GST-led price correction in food items to boost branded consumption, says Marico CEO

Gupta said that the FMCG sector is now lapping a lower base, and the growth momentum should continue into the next financial year.

December 15, 2025 / 13:36 IST
Saugata Gupta

FMCG major Marico will continue to bet on premiumisation and volume growth as it believes that the sector is benefitting from the ongoing shift from unbranded to branded products, especially in the foods portfolio, amid renewed affordability after GST revisions, managing director and chief executive officer Saugata Gupta told Moneycontrol in an interview recently.

Gupta said diversification, global expansion and digital transformation will be key priorities for the company over the rest of the decade, as Marico runs its core business in parallel with what it calls “Marico Engine 2”, a full-fledged consumer digital company.

He spoke on topics ranging from inflation trends, Direct-to-Consumer (D2C) brand penetration, influence of aritificial intelligence (AI) in the FMCG business and top priorities of the company towards the end of this decade.  Edited excerpts:

Q: What are the early signals you are getting on the revival of urban demand and rural recovery?

A: Rural demand began recovering a couple of quarters ago, supported by favourable government policies and a reasonably good monsoon. As a result, rural markets appear steady. Urban markets saw two favourable tailwinds, one where food inflation declined, and, second, where GST reduction significantly enhanced affordability, especially for foods and mass personal care items. The packaged food penetration in India is quite low. Boost in food items is expected to positively impact urban consumption as consumers increasingly prefer hygienic and convenient packaged food options.

Overall, the outlook is promising and there's a huge opportunity. The sector is now lapping a lower base. The second half should be much better, and the growth momentum should continue into the next financial year.

Q: With inflation easing sharply in recent months, how are you seeing demand shape up in your high-frequency data, especially when you factor in improved affordability from the GST cut, a potential shift from unbranded to branded products, and the continued strain on spending among lower-income consumers?

A: The most significant change has been affordability. The GST cut to 5 percent from 18 or 12 percent is a significant price drop, making products far more accessible and affordable. People are aspirational for brands. The biggest impact is on food—most packaged food now falls under the 5 percent GST slab.

The food segment forms a significant part of the consumption basket for the bottom of the pyramid, so they may shift from unbranded to branded products. We are now seeing some gradual improvement. This reduces the gap between unbranded and branded products, which helps organise the market and supports the growth of branded players. Overall, the trend is positive.

Q: If you look at the large, listed consumer companies, many are still growing in single digits. Isn’t that a disappointing trend for a sector that should ideally be delivering stronger, double-digit growth?

A:  It depends on the portfolio. In mass consumption, personal care (portfolio) penetration is very high. Therefore, the only driver of growth is premiumisation and increasing the frequency of consumption.  Brands must continuously innovate and create new needs or tap unmet needs.

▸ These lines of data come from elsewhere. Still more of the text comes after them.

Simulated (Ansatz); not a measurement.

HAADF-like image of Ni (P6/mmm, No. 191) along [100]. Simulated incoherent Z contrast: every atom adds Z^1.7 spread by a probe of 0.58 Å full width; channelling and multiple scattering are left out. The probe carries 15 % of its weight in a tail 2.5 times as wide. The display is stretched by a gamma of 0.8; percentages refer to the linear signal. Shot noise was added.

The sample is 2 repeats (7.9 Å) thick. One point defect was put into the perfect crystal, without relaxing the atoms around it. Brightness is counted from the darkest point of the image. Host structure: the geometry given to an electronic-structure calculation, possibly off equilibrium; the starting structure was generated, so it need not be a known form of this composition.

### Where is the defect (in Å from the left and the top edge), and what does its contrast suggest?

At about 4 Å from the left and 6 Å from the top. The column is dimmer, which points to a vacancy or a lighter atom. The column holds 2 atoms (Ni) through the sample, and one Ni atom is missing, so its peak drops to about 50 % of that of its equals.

Q: What do you think about the balance between volume-led growth and premiumisation?

A: In an emerging market, growth has to be voluminous and should also gain market share. We check every quarter as to how much percentage of our brands have gained penetration, which means you are acquiring more consumers and how much percentage of your business has been protected or have gained market share. This dual focus forms the fundamental approach for sustained growth. Therefore, a fundamental, volume-led growth, either by driving category growth or gaining market share, is far more sustainable than growing the top line through pricing and bottom line through cost cuts.

Q: You’re working towards a Rs 20,000-crore top line by 2030, and Parachute still makes up about 36 percent of your revenue. As you push harder into foods and nutraceuticals, do you expect Parachute’s share of the portfolio to shift meaningfully, or does it remain the anchor even as newer segments scale?

A: Our digital, foods and premium personal care business has grown significantly from around 6 percent in 2020 to 22 percent today. We expect it to reach ~25  percent by FY27. Last quarter, we implemented a 60 percent price increase in Parachute, and this led to a slight decline in volumes, but overall, we still delivered 7 percent volume growth. We are trying to premiumise the business and de-risk the business concentration. This is the same direction we are pursuing -- both in India and internationally.

Q: What has been the influence of AI in your business so far?

A:  We are experimenting with AI, especially in the digital world, across content creation, packaging design, and consumer insights. We believe that it actually drives far more productivity. There is immense potential for AI, especially in consumer-facing applications, particularly in assisted selling. AI-based selling enables us to leverage store profiles and sales history to make smarter decisions.

Q: What are the two or three big priorities for Marico till the end of the decade?

A: Diversification remains a big focus for us, along with continued globalisation. A third critical priority is digital transformation. For us, it is imperative to ensure that an incumbent can be equally successful with digital brands. This is what we call the Marico Engine 2 – a full-fledged consumer digital company. The business model is completely different and running both models in parallel positions us strongly for the future. And lastly, as we continue to scale, a key challenge is maintaining the founders’ mentality or entrepreneurial mindset.